November 13th, 2017
(written by lawrence krubner, however indented passages are often quotes). You can contact lawrence at: firstname.lastname@example.org
A big issue, and the resistance to diversifying one’s social circle feeds into almost all of the other problems that the USA faces, including racism and the concentration of wealth. Maybe the problem is that when folks are in their 20s any mixed gender get together feels like a date?
When I encourage twentysomethings to ask their weak ties for favors or coffee dates, there is often a fair amount of resistance: “I hate networking” or “I want to get a job on my own” or “That’s not my style.” I get it, but that doesn’t change the fact that new things almost always come from outside the inner circle. Twentysomethings who won’t use their weak ties fall behind those who will.

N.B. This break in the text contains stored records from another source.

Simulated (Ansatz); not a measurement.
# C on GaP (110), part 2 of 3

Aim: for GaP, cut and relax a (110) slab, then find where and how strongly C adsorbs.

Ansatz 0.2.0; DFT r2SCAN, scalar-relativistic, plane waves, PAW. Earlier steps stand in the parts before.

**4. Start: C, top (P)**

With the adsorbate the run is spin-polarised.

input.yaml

I once had a fortune cookie that read A WISE MAN MAKES HIS OWN LUCK. The single best thing we can do to make our own luck in our twenties—and in a tough economy—is to branch out and cultivate our weak ties. Research shows that our social networks narrow with age, as careers and families become busier and more defined. So this is the decade to be connecting, not just with the same people having the same conversations about how work is lame or how there are no good men out there, but with those who might see things a little differently. The urban tribe may bring us soup when we’re sick, but it’s the people we hardly know who will swiftly and dramatically change our lives for the better—in our 20s and in the years to come.